Washington D.C. - 11 July 2026 - The World Institute for Conservation and Environment (WICE) shares reflections from Kenneth MacClune, WICE’s Environment Advisor, who just returned from London Climate Action Week (LCAW) 2026, which ran from 20 to 28 June. MacClune attended on behalf of People’s Courage International (PCI), contracted through ISET-International. He presented research on climate risk and informality. His read on the week informs how WICE should continue to build out its blended finance work.


Ken MacClune, WICE Environment Advisor, and Laura Hammet, WICE Consultant, meeting for coffee during London Climate Week.
Ken MacClune, WICE Environment Advisor, and Laura Hammet, WICE Consultant, meeting for coffee during London Climate Week.

LCAW 2026 convened under the theme “Climate Cooperation in a Fractured World.” Programming covered finance, resilience, energy, nature, health, governance, geopolitics, and diplomacy. The week drew a strong turnout despite a sustained and record heatwave, quite timely and ironic for all of the climate researchers and activists in attendance.


For MacClune, a significant takeaway from LCA was the change in posture. Climate action has moved from setting targets to making systems deliver; and it is doing so under harsher conditions. Finance was the dominant thread of the week, in which discussions centered on capital allocation, measurable outcomes, and the trying to close the gap between commitments and money that actually moves.

UN Secretary-General António Guterres argued that finance ministries, central banks, planning ministries, and public investment authorities should treat climate risk as core economic policy. He added that capital markets should value resilience rather than treat it as a soft public-good add-on.

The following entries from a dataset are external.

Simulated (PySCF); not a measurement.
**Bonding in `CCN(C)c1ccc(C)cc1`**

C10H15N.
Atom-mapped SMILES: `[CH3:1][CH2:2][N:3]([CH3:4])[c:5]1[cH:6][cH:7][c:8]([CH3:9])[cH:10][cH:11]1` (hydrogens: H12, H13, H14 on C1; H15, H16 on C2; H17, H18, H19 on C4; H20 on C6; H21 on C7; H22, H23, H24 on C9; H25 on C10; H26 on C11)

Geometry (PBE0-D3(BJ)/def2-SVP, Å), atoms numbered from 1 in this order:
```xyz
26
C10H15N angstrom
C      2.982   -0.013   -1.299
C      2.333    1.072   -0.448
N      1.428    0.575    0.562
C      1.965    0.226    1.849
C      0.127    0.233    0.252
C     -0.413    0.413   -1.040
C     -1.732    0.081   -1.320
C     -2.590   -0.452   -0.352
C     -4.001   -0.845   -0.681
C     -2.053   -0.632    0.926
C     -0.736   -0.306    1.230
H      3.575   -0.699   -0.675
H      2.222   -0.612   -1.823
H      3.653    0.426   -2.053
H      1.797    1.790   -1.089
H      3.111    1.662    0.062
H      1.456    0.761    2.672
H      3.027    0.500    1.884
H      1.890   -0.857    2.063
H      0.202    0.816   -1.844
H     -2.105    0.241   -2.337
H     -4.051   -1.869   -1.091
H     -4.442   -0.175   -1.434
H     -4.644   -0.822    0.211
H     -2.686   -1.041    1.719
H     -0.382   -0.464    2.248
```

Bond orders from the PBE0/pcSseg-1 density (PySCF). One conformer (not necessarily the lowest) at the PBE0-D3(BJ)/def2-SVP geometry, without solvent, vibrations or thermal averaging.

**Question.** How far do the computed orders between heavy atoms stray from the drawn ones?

MacClune’s own contribution centers on a gap he calls grounded finance.


“Grounded finance is capital that reaches the places where people live, work, and move, and that changes conditions on the ground rather than sitting in instruments and pledges one or two steps removed from the people it is meant to protect,” said MacClune. “The week was strong on the architecture of finance and thin on the plumbing that connects it to the populations most exposed.”

MacClune identified the deeper issue as a power differential. Global finance sits on one side, while the communities that need financing to meet their own adaptation needs sit on the other. When terms are set far from the ground, the effect is not only slower flows. It skews what gets funded toward responses that fit the financier’s risk model rather than the community’s reality. Adaptation is by nature a bottom-up problem. MacClune assessed the resulting risk of maladaptation as high.


The heat in London also made the resilience case difficult to avoid. One extreme-heat session at the London School of Economics was cancelled because the venue was too hot. Resilience to heat, drought, flood, and storm stopped reading as secondary to mitigation, and instead read as a central economic, fiscal, and governance question.


MacClune summarized the week as a move from ambition architecture to delivery architecture. The emphasis has shifted away from who holds the better pledge, and instead falls on which systems move money, reduce risk, change incentives, and protect people. MacClune flagged that becoming too technocratic and capital-led can become a significant risk.


“The opening is for the implementation and systems work that many of us do,” said MacClune. “That means incentives, governance, institutional capacity, exposed populations, and the connective tissue between plans and outcomes.”


That framing, to test whether finance is actually reaching the ground, shapes how WICE thinks about the future of international development and closing the finance gap for many climate projects that have been left severely underfunded in the last year. WICE intends to not only address the “finance architecture” but the “question around plumbing.” Blended finance structures can move concessional and catalytic capital into the projects, communities, and markets that most need it. That work is already underway through the Congo Basin Forest Finance Facility and the Blue Impact Fund. Both are built to channel capital toward measurable outcomes for exposed populations rather than pledges held one step removed.